Debt mutual fund managers and mutual fund advisors have been asking conservative investors to stick to short duration debt funds to ride the volatile phase in the money market. According to the Sebi mandate, short duration funds can invest in debt instruments with maturity between one and three years. That means these schemes are meant for short-term investments of up to three years. They are somewhat in the middle when it comes to interest rate risk. They are riskier than liquid, ultra short term, and low duration funds. However, they have a lower risk compared to medium duration and long-term funds.
These schemes invest in both short term bonds and very short term instruments. They invest in treasury bills, commercial papers, certificates of deposits and so on to take care of their liquidity needs. They also invest in corporate bonds, government securities, etc.
A rate hike is always bad news for debt mutual funds. When interest rates go up, NAV of debt funds come down. This is because of the inverse relationship between yield and prices. So it makes sense to invest in these schemes in a rising rate scenario. Short duration funds fare better than long-term funds in a rising interest rate scenario. When the rate goes up, short duration funds also get to invest in papers with higher coupon or interest rates.

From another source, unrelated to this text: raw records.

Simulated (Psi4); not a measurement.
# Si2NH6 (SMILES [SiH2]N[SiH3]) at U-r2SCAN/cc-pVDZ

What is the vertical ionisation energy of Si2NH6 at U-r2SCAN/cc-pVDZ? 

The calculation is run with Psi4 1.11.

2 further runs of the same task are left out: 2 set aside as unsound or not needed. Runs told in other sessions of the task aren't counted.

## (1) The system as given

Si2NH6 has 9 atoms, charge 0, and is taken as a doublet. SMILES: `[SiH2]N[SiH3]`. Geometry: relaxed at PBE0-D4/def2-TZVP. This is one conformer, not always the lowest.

The Reserve Bank of India paused recently after a series of rate hikes. However, there is no consensus on future rate cuts. Most money market pundits believe the RBI might adopt a wait and watch approach, as the threat of inflation is still in the horizon. Central banks around the world continue to wrestle with inflation.
In short, if you are looking for debt schemes to invest for one to three years without not much volatility, you may check out short duration funds. However, make sure to choose schemes that do not take extra risk for extra returns. Safety should be your prime concern when it comes to debt investments.
There is no change in the list. All recommended schemes have performed well. Follow our monthly updates to keep track of the performance of your schemes.
BEST SHORT DURATION FUNDS TO INVEST IN 2023
• HDFC Short Term Debt Fund
• ICICI Prudential Short Term Fund
• Axis Short Term Fund
METHODOLOGY:
ETMutualFunds.com has employed the following parameters for shortlisting the debt mutual fund schemes.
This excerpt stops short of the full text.